Rare purity of spirit
Andrew Lambirth
Constantin Brancusi: The Essence of Things Tate Modern, until 23 May
Constantin Brancusi (1876-1957) is a founding father of Modernism who somehow gets slightly forgotten. There has never been a major exhibition of his work in Britain, and, although the Tate has several pieces by him, because he doesn't fit into the kind of categorisation art historians prefer, he is oddly marginalised. Yet he produced some of the most exquisite, serene and musical sculptures ever, and lent speed to the introduction of abstract and primitive modes into modern art. He is unfashionable perhaps because he was such a skilled maker, intent on his craft, refining and polishing his sculptures to the peak of perfection. Such skill is frowned upon in this age of ideas-driven art. Yet Brancusi's work is conceptual as well as material, sophisticated but also passionate. It's just not easy to write ahout.
Born and trained in Romania, a hundred years ago Brancusi apparently walked to Paris, where he worked (very briefly) as an assistant to Rodin. before settling to the practice of carving. Already the myth was evolving. There is no doubt that Brancusi was careful to stage-manage his public persona, deliberately playing the peasant who wore clogs and dressed in white, but there is in this more of native cunning than cynicism. Brancusi's work has a rare purity of spirit that would have been impossible for a cynical self-seeker to achieve. His distillation of forms — his radical abstraction — seems to arise directly from a desire to purify art, to take it back to its simplest terms, in effect to drink from the fount not from the tap.

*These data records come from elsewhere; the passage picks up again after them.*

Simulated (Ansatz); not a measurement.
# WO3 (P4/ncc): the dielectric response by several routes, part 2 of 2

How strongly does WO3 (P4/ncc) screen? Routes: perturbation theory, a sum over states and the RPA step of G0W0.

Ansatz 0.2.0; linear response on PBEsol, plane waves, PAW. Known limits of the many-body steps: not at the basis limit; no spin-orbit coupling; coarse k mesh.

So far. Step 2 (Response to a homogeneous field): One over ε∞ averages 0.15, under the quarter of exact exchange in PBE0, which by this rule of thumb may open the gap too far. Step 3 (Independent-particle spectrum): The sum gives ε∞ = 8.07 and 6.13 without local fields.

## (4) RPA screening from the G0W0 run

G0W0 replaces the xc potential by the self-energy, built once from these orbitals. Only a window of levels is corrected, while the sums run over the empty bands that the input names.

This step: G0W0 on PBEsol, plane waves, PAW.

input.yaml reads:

Brancusi was a pioneer of direct carving, which means that he worked directly with the stone or wood without recourse to a maquette or model. (In those days it was much more common to employ assistants to cut your marbles for you; most academic portraits and allegorical groups were copied by staff from clay originals.) His first carving was 'The Kiss', three versions of which Brancusi made between the years 1907 and 1916. Two of these are in the first room, or antechamber, of the Tate's remarkable exhibition. The material used is stone, limestone in the case of the later, more refined version. It was to remain a favourite with Brancusi, and though he is also celebrated for his hand-polished bronze sculptures, this exhibition concentrates on his carvings, showcasing some 35 works.
The second gallery is devoted to a clutch of disembodied heads like eggs, mostly carved in marble, lying as if pillowed in sleep in individual vitrines. Brancusi is here seeking the essential form of the head, seeing how far it can be simplified before all sense of human presence is lost. Only one head is made from wood, and it perches upright on a pole, an armoured, unsubtle presence in the delicate marble and plaster context of its fellows. The extreme reduction is reached in the next room, which is given over entirely to one sculpture, modestly entitled 'Beginning of the World'. It consists of an oval-ish headshape on a polished steel platter, mounted on a limestone base.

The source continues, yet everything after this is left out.